Clerks frustrated with state inaction on same-sex marriage license direction

Update: Story now includes response from state records office and attorney general’s office.

OSHKOSH – Marriage licenses for same-sex couples continue to be issued in the state. But you can’t get them everywhere.

By Tuesday, 49 of Wisconsin’s 72 counties were taking marriage license applications, with some clerks waiving the five-day waiting period; however 23 counties are not. They’re choosing to wait for clarification on a federal judge’s Friday ruling that struck down Wisconsin’s ban on gay marriage.

One of the counties waiting is Winnebago.

“We live in the wrong county right now,” said Allen Borgwardt, standing next to his partner, Bob Archer. “And had we lived in another county, we could be married by now.”

Borgwardt and Archer – both of Neenah – are asking the Winnebago County clerk every hour for a marriage license. Every time, they’re denied.

Ironically, the couple of 21 years became domestic partners in the very same room in October 2009.

“I believe we were couple 55,” said Borgwardt.

The two aren’t angry with the county clerk, but left wondering what the county’s decision to wait means for their marriage hopes.

“I guess I’m a little bit frustrated as to why I’m being told that I’m less than someone else,” said Archer.

“Is this a personal decision for you?” FOX 11’s Bill Miston asked Winnebago County Clerk Sue Ertmer.

“Of course not. No, no,” Ertmer quickly responded. “We’re agents of the state. We can only do things when the state directs us.”

According to a spokeswoman of the state office that handles marriage licenses, the agency is holding, but not processing, same-sex marriage licenses of couples who married after a federal judge overturned the state’s same-sex marriage ban.

So, until that happens, Ertmer says she’s following the county lawyer’s guidance to not issue licenses.

The Wisconsin Vital Records Office says it hasn’t received guidance from Wisconsin Attorney General J. B. Van Hollen on what to do with the licenses, but says it will “fulfill all administrative duties required with regard to registering vital records. Once there is an ultimate decision made on this issue, the responsibility will be on individuals to make any necessary changes to their record,” according to a statement emailed to FOX 11.

Hundreds of gay couples have married since U.S. District Judge Barbara Crabb overturned the ban.

Van Hollen is appealing the decision and has said the ban remains in force. But spokeswoman Jennifer Miller says Van Hollen hasn’t told the state records office how it should handle licenses.

Van Hollen’s spokeswoman, Dana Brueck, said in a statement that the attorney general’s office has contacted Vital Records, but she wouldn’t say what, if any, advice was given.
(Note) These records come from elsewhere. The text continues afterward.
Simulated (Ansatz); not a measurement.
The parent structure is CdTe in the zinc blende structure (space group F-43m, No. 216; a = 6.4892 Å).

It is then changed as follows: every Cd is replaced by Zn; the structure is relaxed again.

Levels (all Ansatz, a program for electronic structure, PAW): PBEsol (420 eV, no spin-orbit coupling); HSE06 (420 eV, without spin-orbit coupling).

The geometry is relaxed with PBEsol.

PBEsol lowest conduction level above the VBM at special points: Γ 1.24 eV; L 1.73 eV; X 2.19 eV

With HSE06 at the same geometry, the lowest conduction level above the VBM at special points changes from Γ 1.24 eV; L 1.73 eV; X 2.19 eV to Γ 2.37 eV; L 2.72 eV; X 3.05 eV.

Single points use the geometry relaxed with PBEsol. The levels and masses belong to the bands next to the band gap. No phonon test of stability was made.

“It’s put us in a very precarious position,” said a frustrated Ertmer. “And I empathize completely with the people that are coming in.”

Ertmer and other clerks say their frustrations stem from the state level. Particularly with state officials’ statements that contradict their own interpretation of the ruling striking down Wisconsin’s gay marriage ban.

“Press releases coming out from [Wisconsin Attorney General J.B. Van Hollen’s] office that says, well nothing’s changed,” said Brown County Clerk Sandy Juno. “Then you have a federal judge giving an order that it’s unconstitutional to have the ban.”

Juno says she stands by the county lawyer’s decision to allow same-sex couples a marriage license. This as Wisconsin’s attorney general is seeking a court order stopping them.

“Nobody’s come forth to say, ‘this is our position as a state,’” Juno said.